House Bill 612, titled the “Fostering Care in NC Act,” is currently moving through the North Carolina General Assembly. It passed the House and now awaits action in the Senate. Yet despite its promising name, HB 612 does little to address the systemic failures harming our children. Most notably, it fails to guarantee that children in foster care have their own client-directed attorney — someone whose sole job is to represent their expressed wishes and legal rights in court, not just what others think is best for them.
This isn’t just a moral oversight — it’s a data-backed mistake. Research from the American Bar Association shows that children with legal counsel exit foster care into permanent families up to 3.5 times faster, with no negative effect on reunification efforts. That means fewer years spent in limbo, less trauma from placement disruptions, and a better chance at healing and thriving.
Children in North Carolina’s foster system are moved an average of three times per year. Each move severs bonds, disorients young minds, and reinforces the message that they are unwanted or unsafe. The long-term impact? A significantly higher risk of depression, PTSD, chronic illness, homelessness, incarceration, and suicide. We cannot keep asking children to endure this while failing to provide the protections they deserve.

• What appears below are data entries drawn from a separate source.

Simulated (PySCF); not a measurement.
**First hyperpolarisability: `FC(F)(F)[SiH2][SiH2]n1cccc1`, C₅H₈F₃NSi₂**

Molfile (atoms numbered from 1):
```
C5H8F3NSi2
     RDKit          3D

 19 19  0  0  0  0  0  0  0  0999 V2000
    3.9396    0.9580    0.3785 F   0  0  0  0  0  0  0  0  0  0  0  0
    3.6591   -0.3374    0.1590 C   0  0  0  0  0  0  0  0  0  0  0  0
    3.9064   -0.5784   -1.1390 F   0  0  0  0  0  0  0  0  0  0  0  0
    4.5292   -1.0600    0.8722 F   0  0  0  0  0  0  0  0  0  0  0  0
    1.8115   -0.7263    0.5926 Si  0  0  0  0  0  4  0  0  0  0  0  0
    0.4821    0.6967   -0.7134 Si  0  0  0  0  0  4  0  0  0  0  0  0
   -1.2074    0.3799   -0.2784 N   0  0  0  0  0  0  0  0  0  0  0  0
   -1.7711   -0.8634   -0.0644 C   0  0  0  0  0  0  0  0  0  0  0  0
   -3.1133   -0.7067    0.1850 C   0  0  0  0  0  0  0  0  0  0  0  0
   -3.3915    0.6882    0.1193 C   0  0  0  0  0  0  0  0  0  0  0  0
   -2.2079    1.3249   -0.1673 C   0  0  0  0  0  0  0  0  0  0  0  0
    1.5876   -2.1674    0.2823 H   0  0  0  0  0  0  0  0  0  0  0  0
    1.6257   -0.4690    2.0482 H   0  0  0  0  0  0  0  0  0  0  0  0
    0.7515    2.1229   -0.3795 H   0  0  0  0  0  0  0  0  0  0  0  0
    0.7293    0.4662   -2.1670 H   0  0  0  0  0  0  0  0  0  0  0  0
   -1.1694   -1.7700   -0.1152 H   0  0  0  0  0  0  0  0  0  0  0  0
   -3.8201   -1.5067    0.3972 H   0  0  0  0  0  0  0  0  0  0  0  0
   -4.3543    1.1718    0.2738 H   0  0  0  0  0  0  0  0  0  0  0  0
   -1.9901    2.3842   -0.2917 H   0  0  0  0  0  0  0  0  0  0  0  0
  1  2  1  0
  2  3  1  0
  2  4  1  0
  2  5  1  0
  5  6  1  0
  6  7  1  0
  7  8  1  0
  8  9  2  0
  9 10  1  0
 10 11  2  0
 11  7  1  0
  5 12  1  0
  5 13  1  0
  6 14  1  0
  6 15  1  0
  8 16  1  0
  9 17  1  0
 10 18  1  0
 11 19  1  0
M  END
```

One small but meaningful step in the right direction would be to amend Section 13.(b) of HB 612 — specifically (B1)(4), found on page 13, line 30. As written, the bill limits the ability of caregivers to object to a child’s removal unless the court-ordered plan is adoption. That may sound reasonable — until you realize how few children it actually protects.
According to the most recent AFCARS (Adoption and Foster Care Analysis and Reporting System) data, only 25% of North Carolina’s foster children have adoption as a permanency goal — and that’s with the current Guardian ad Litem program in place. Of those, 55% have already been in care for over two years, and nearly a quarter for more than 30 months. That means 75% of children in our system wouldn’t benefit from this provision at all. What happens to the majority who are instead caught in a revolving door of failed reunifications, temporary placements, and broken promises?
Removing the adoption-only language from Section 13.(b) would allow any caregiver who has cared for a child for the previous 12 consecutive months to object to a removal, present evidence, and cross-examine witnesses in court. This change wouldn’t hinder reunification or adoption — it would simply ensure that a stable, long-term caregiver’s voice is heard before a child is moved again. It’s a commonsense reform to reduce trauma and promote stability.
But we can’t stop there. Children in foster care need more than procedural tweaks — they need rights. Chief among them: the right to a client-directed attorney. North Carolina already provides attorneys for birth parents and social workers. Why not for the child, who stands to lose the most? Appointing such counsel doesn’t mean every child will get their way — it ensures they are heard. And it aligns with core American values: fairness, voice, and due process.
North Carolina must do better. We must stop treating foster children as afterthoughts in a bureaucratic maze. The trauma they endure today affects who they become tomorrow — students, workers, parents, citizens. If we want a stronger state and a more just society, we must start by ensuring these children are seen, heard, and protected.
The Fostering Care in NC Act may have a compassionate title, but titles don’t protect children — policy does. And right now, this policy fails to meet the moment. If lawmakers truly want to reform foster care, they must listen to the voices of those living through it. And right now, those voices are silenced.
Guarantee legal counsel. Amend HB 612. Give North Carolina’s foster children the voice and protection they deserve.
Because if they don’t matter to us — what does?